“Anonymous Soldiers: The Struggle for Israel, 1917-1947,” by counterterrorism expert Bruce Hoffman, is not for the faint of heart. Comprehensive, with penetrating thoroughness and interesting though at times excessive detail (there are almost 100 pages of notes and bibliography), the book may be a challenge to read and absorb.

It is less a book for the general reader than a specialized volume covering terrorism and counterterrorism over a 30-year period in the narrative of Israel, the Palestinians and the British Mandate.

Hoffman, relying on recently declassified documents, portrays the chaos in Palestine that followed British efforts after World War I to establish peace in the region. Jewish extremists were a primary cause of British government policies and political decisions to eventually abandon Palestine, setting the stage for the emergence of the modern state in 1948.

But prior to that time, the warring sides and their “anonymous soldiers” (non-state actors) utilized terror as British authorities tried to reconcile the demands of the Jews and Arabs.

Ultimately the British failed to develop the historic mandate conferred by the League of Nations in 1919, but in the process spawned terrorism and counterterrorism units to take what the world would not give them.

The Jews responded to British and Arab oppression by the organization of lethal force via the Zionist groups Irgun and the Stern Gang, which included such later-day Israeli heroes as Ze’ev Jabotinsky, Menachem Begin and Yitzhak Shamir.

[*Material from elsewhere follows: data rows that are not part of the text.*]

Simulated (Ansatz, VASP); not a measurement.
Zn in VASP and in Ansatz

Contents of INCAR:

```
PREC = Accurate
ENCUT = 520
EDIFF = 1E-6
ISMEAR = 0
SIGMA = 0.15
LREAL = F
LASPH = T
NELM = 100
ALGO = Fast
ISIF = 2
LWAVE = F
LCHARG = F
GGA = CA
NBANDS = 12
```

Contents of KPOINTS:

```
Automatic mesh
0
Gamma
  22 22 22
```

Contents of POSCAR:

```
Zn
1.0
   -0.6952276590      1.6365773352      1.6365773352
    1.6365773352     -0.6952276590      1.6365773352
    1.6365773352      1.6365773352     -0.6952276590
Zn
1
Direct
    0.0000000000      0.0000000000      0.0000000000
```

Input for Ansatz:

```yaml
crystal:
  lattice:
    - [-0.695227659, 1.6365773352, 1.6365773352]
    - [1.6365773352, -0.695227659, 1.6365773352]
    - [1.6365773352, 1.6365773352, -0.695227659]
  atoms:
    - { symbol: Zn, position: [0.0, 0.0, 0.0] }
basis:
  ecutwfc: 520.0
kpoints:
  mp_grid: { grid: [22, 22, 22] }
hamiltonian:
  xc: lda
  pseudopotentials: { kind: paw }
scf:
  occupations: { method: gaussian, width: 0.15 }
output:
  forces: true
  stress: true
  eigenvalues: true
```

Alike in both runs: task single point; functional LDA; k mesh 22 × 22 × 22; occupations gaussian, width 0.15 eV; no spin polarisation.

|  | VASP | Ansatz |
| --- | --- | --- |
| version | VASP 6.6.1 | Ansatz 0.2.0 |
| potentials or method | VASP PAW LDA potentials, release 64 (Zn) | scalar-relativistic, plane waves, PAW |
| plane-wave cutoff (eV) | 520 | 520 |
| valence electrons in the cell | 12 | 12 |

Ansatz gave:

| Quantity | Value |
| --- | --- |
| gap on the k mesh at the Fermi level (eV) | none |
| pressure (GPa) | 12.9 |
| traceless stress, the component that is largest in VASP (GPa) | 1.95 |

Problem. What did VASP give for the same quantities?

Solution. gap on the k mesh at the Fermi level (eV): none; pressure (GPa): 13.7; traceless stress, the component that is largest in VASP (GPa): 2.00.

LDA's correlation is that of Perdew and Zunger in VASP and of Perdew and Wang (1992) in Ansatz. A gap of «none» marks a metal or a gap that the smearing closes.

These groups carried out deliberate acts of anti-colonial violence, including the horrific  bombing of the King David Hotel in Jerusalem. The July 1946 attack destroyed British government and military offices, and left 92 dead. Hoffman shows the Jewish leadership second-guessing its actions, and claims that they planned to give warnings before the explosion.

Hoffman outlines this “pre-history of the State of Israel” and draws a sobering conclusion: The march to Jewish statehood employed every conceivable means of intervention, including diplomacy, negotiation, lobbying, civil disobedience and propaganda. Yet when one examines how diplomats arrived at the policy decisions leading the British to abandon Palestine, it was the bloodletting, first and foremost, that influenced the day. This was terrorism “carefully calculated and choreographed,” Hoffman writes.

Even Winston Churchill, a lifelong Zionist, found his prodigious political skills insufficient as he promoted a “separate states” solution. The plan was torpedoed by the Jewish terrorists’ assassination of Churchill’s colleague Lord Moyne, the British cabinet minister for the Middle East. Such acts caused disruptions and setbacks in the negotiation process.

The 30-year period of the British Mandate was replete with actions by Jewish extremists in a terror/guerrilla campaign blurring distinctions between terrorism and counterterrorism. Morale throughout the region already was shattered when the King David was bombed.

Hoffman poses the question: Did terrorism work, was it effective? Many readers will not like his conclusion.

Repercussions of the excesses by both Jews and Arabs made each party to the violence no less sanguinary or abominable. Anti-Semitism rose throughout Europe but especially in Poland, which exported thousands of Jews to Palestine.    Hoffman is convincing that terror works — at least sometimes. British men, women and children eventually were evacuated from Palestine as the Jewish underground pushed the cost of occupation higher.

Echoes of headline-grabbing and heart-wrenching terrorism in the contemporary world come to mind: the 1983 bombing of the Marines barracks in Beirut, the 9/11 catastrophe in New York. The wars in Iraq, Afghanistan, Syria and other bloody locales are reminders that terrorism and counterterrorism alike are irrational and yet may be productive of historic fulfillments such as the struggle for Israel, 1917-1947.

“Anonymous Soldiers: The Struggle for Israel, 1917-1947” by Bruce Hoffman (618 pages, Alfred A. Knopf)

Stephen Mark Dobbs is a historian and a consultant in philanthropy.